American Airlines to ground marketing plans for homosexuals
DALLAS (BP)-- After a year-long campaign to dissuade American Airlines from its aggressive support of homosexual organizations and activities, pro-family leaders announced March 23 the airline would back off its pro-homosexual marketing strategy.
Southern Baptist Convention Ethics & Religious Liberty Commission President Richard Land, who worked with other evangelical groups in pressuring American Airlines President Robert Crandall to modify his company's marketing strategy, commended the airline for their responsiveness to the group's concerns.
Pro-family groups charged the air carrier with traveling "a family unfriendly path" in February 1997, citing the company's sponsorship of homosexual "pride" events, its financial support of homosexual advocacy groups and its "aggressive pursuit of the gay travel market."
Crandall agreed to halt American's sponsorship of homosexual parties and refrain from targeting and promoting the homosexual travel market and to instead maintain a position of neutrality. The airline currently advertises discount fares for "domestic partners" and for "gay cruise partners."
American Airlines officials agreed to:
-- promote itself to every customer constituency as an outstanding air carrier, while maintaining a strictly neutral stance with respect to lifestyle;
-- refrain from open advocacy or endorsement of organizations with active political agendas;
-- advertise and promote its service in those media it deems appropriate.
Both sides in the dispute acknowledge that the company may continue to advertise in a generic way in publications which cater to the homosexual community.
In remarks on the SBC ethics agency's national radio program, "For Faith & Family," Land said The Disney Company -- the target of economic action from several organizations including Southern Baptists -- could take a lesson from the air carrier. "If the Disney corporation had responded to our concerns with them early on as American Airlines did, there probably would not have been a call to boycott." He said boycotts are always "a measure of last resort."
In a Feb. 18, 1997, letter to Crandall, Land joined executives from the Family Research Council, Concerned Women for America, American Family Association, Coral Ridge Ministries and Focus on the Family in criticizing "American's support for homosexual activism."
The letter warned the company's embrace of a homosexual activist marketing strategy would damage its customer base: "Corporate acceptance of the gay rights agenda would also alienate millions of American's customers who are pro-family. Most people with traditional values do not adopt the tactics of disruption that the gay militants use, but they do vote with their pocketbooks."

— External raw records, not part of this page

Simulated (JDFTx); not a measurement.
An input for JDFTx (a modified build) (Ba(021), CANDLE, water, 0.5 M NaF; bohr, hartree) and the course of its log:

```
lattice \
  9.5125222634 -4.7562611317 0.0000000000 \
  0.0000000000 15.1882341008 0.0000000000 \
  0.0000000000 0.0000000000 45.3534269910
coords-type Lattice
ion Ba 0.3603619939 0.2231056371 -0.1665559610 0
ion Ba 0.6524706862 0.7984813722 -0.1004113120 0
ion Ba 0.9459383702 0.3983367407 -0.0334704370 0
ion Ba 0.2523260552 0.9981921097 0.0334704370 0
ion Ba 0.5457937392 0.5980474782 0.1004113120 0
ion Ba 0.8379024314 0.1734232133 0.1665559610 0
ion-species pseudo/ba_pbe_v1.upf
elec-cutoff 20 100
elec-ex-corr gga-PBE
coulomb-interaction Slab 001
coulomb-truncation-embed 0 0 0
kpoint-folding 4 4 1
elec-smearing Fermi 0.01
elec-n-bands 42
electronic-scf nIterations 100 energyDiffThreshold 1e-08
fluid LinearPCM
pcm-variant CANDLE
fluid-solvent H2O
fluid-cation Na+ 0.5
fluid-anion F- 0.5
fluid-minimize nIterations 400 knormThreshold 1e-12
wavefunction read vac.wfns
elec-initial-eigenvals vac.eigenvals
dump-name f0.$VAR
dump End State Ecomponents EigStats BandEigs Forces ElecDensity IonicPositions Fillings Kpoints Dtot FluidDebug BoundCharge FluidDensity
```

Reacting to the letter last year, the Gay & Lesbian Alliance Against Defamation called the SBC agency and other evangelical groups "radical religious hate groups" seeking to "ground" American Airlines and urged its patrons to write the airlines and "let them know you support their work with the lesbian, gay, bisexual and transgender community."
While taking aim at "the extension of undue privileges" stemming from pressure from a militant ideological agenda, the company's critics said homosexual employees should not be denied "any (personnel) benefits rightly due" them.
And Land emphasized concerns about American's support and sponsorship of homosexual events was separate from the company's right to sell tickets to whomever it pleased.
"I would protest if American or any airline stopped selling tickets to homosexuals," Land said. "That would be discrimination. Homosexuals have a right to fly just like anybody else."